One thing is certain; the more I teach, the more I learn. There are so many technical lessons: lessons about values, lessons about color, lessons about edges, lessons about composition, lessons about materials. We need to master all these skills and train our eyes to see, calculate, and arrange the elements of our painting in order to create a good work.
But there are a few lessons that fall into none of these categories. I have come to believe they may be the most important lessons of all. These are more ephemeral lessons that help us create the paintings that come from our hearts. Lessons that keep the joy of learning alive and help us to follow our hearts.
1. The first, and most important lesson, is to allow ourselves to fall in love with the beauty around us. Here I’m paraphrasing several well-known artists: Dan Gerhartz OPAM, Kathie Odom OPA, and the late Richard Schmid. I heartily agree. The first workshop I took, about 5-6 years ago, was from Michelle Dunaway at The Barn in Putney, VT. One of the first things Michelle said, quoting her mentor, Richard Schmid, was this “No camera ever fell in love with its subject, but every artist does”. I remember thinking, oh my gosh, I’ve always felt this way, but thought maybe I was crazy! Certainly I’d never heard another artist say anything like this. Immediately I knew I was in the right place.

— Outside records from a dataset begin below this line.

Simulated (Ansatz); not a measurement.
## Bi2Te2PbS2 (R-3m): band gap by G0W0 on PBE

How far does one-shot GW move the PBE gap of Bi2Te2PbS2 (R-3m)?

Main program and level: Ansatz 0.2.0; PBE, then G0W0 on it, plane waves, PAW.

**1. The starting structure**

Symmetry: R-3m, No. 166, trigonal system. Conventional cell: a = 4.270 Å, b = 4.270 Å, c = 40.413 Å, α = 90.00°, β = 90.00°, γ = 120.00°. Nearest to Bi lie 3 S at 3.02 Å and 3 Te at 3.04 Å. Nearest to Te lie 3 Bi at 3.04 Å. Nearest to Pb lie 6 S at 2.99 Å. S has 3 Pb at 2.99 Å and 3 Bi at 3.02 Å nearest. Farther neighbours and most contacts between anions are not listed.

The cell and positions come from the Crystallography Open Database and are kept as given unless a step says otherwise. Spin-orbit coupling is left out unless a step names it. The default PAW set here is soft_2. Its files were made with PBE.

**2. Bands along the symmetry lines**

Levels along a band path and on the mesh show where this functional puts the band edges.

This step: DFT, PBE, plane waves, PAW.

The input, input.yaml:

Our very best works are those created when the subject moved us deeply, spoke to our souls, and created a sense of wonder and awe within us. I’ve often been told, “I don’t see what you see!” But this is teachable. What I cannot teach is how to fall in love with your subject. That has to come from within. When you become so motivated by the scene in front of you, whether it’s a portrait, landscape, or still life, you’re hooked! When the play of light across the scene dazzles your eye and engages your mind, you have already begun a fine painting, whether or not you even have a canvas in front of you. Beauty is the job of the artist – finding it, appreciating it, and presenting it to the world so that they can see it, too. I’ve always considered this a sacred trust, the special gift God has given artists that keeps us motivated and on fire.
2. The second most important lesson is self-confidence mixed with a healthy dose of humility. Now this one is tough, because it takes so much work on the part of the student to develop the skills and the eye to trust their instincts. Trust me on this one, I’m still learning. But the more we paint, the more we surround ourselves with people who desire our success and don’t hesitate to point out areas where we are succeeding, the faster we can go down this path. I think a lot us have that nasty little voice in our heads telling us how far short we are falling, and if we listen, we wind up ruining a shocking number of paintings that had real potential. I’m always telling my students, we are all beginners! Every one of us started out as a beginner, even the very best artists, so don’t be too hard on yourself. Some will stay the course, some won’t. Life may have other ideas for you, and that’s fine. But for those of you who want to continue to pursue excellence in art, stay away from those who are way too good at finding fault. The world is full of them. It’s a much faster learning curve to play from your strengths rather than always focusing on your weaknesses. I’m not talking about Pollyanna friends who only tell you what they think you want to hear, I’m speaking of the true friend who recognizes your gift. We all need encouragement and honest criticism. Here’s another way of putting it: if you teach, do you teach your students to paint like you, or is your goal to give them the skills to paint like themselves? We all have an artistic voice; it’s as natural as speaking or hand writing, but if the student’s goal is to learn to paint like the instructor, that voice is going to be hard to find. Choose an instructor who will be able to help you become the best artist you can be.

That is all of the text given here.